Over the weekend the New York Times ran a piece about the upcoming award of the NSF petascale contract. The piece is based on
…documents that were accidentally placed on a federal government Web site for a short time last week.
and alleges that the documents show that IBM is going to build the Track 1 machine and that the machine will be placed at the NCSA.
The tone of the article is that there’s something afoul in the system awarding the machine
The award has been eagerly pursued by a number of supercomputer centers and state governments. Word of the decision to award the contract to I.B.M. to build a production version of a computer that is now intended for the Pentagon’s Defense Advanced Research Projects Agency has created widespread concern in the past week among some computer scientists involved in designing and building the nation’s high-performance computers.
I’m not sure why we’re conflating the DARPA HPCS program and the NSF procurement, or why there is any conflict there. I’ve read a few other blog postings on the internet that speculate that NCSA proposed their DARPA machine for the Track 1 build. If true this is risky, which is perhaps the point the Times was (obliquely) making. Also, HPCS machines obviously aren’t “intended” for DARPA, but that’s semantics.
The concerns seem to be about political influence in the process
Several government supercomputing scientists said they were concerned that the decision might raise questions about impartiality and political influence.
I’ll let you draw your own conclusions about whether there’s anything untoward going on. I personally think there’s way too little evidence to be speculating about anything.
The article also throws in some concerns about the Track 2 award.

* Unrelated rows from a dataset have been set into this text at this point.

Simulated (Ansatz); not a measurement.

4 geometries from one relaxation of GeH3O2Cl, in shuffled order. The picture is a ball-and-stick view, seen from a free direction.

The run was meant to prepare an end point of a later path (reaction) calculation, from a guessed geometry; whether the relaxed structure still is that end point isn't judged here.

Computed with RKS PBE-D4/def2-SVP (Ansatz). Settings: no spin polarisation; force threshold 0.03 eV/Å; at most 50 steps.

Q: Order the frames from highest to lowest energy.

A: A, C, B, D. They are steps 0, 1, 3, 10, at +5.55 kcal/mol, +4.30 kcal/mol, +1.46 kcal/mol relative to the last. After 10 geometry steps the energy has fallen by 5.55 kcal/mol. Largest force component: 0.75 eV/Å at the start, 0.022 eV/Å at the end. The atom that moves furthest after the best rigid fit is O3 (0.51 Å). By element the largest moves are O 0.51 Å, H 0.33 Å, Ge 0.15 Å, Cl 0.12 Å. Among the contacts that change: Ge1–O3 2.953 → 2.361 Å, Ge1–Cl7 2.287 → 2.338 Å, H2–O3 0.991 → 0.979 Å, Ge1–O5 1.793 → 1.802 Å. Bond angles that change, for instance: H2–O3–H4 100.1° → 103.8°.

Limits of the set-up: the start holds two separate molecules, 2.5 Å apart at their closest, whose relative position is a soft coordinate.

There were also concerns expressed by researchers about a second award discussed in the documents. The N.S.F. would install a Cray supercomputer at the Oak Ridge National Laboratory at the University of Tennessee. Several researchers said they were concerned that although the award was to the university, its operation would be carried out by an Energy Department laboratory.
A researcher for the Pittsburgh Supercomputer Center who identified himself as “grouchyoldcoot” in a Web blog posting, last week wrote: “Having the N.S.F. buy a machine and hand it to the D.O.E. is, well, very unexpected — the D.O.E. has plenty of machines of its own, and the N.S.F. wants to get its work done, not the D.O.E.’s.” The posting was removed on Thursday, but not before it was circulated among supercomputer researchers.
Of course I haven’t read the details of the award so I don’t know what kind of relationship is intended. But it seems to me that it would make a very strong proposal from the evaluator’s point of view for a very large machine to be placed in a university — and used for NSF research — but run by a group of seasoned professionals who run very large machines for a living. It’s totally conceivable that the ORNL guys are effectively acting like subcontractors running the machine for UT and the NSF.